At this point I gave up trying to fix this. The textbook solution of trying to replace the brackets that hold the bands-witch boards, solder the boards to the replacement brackets, and checking the screws and nuts and washers that hold the driver board to the chasis required more disassembly than I was prepared to do. These boards are not designed to be removed, and some of the screws that I had to remove to disassemble this part of the transceiver were really jammed. I guess it is possible to fix this problem, but it’s not easy.

Also, from all the Heathkit service bulletins and all the experiences of the people on the Heathkit Yahoo group I realized that the SB-101 suffers from some serious design problems in the driver and band-switch. This kind of discouraged me.

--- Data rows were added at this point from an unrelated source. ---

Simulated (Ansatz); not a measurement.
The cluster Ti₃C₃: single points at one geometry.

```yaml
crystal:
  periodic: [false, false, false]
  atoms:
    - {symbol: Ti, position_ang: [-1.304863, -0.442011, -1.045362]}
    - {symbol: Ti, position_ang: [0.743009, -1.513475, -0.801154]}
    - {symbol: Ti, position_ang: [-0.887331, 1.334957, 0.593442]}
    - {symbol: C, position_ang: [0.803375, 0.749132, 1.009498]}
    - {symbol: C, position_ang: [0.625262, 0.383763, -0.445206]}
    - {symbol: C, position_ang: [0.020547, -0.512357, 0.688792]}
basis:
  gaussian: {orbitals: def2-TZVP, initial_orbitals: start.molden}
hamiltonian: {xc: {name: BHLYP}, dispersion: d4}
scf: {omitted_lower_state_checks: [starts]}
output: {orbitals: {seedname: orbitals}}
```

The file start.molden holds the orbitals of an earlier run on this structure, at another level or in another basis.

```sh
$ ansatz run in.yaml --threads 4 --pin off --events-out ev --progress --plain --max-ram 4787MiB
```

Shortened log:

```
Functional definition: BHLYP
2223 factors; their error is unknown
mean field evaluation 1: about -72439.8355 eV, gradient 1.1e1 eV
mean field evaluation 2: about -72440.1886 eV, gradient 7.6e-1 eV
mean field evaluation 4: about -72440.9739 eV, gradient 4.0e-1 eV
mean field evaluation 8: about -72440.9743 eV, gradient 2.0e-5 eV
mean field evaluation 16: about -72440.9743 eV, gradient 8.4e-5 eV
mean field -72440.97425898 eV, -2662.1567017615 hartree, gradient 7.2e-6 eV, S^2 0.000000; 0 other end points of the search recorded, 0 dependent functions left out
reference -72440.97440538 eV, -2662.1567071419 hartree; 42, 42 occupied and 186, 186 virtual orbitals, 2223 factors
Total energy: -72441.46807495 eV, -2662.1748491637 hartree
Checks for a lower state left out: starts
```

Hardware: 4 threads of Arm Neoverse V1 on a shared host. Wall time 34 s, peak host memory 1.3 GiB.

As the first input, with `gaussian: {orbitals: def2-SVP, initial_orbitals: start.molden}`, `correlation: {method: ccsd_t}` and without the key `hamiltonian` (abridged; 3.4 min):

I replaced two connectors as part of the restoration. I replaced the UHF antenna socket with a BNC. The old socket was not original (the original was an RCA) and was not well attached to the chasis. A chasis-mount BNC socket fit the hole, is well attached, and more convenient. I replaced the weird Heathkit microphone connector with a more conventional 4-pin socket for which I had two plugs available.

The end result is a transceiver that receives and transmits on all bands (apart from the 29.5MHz sub-band), but with amplitude variations on transmit. Transmit performance was sufficient to chat with a friend for a while, and this was good enough for me.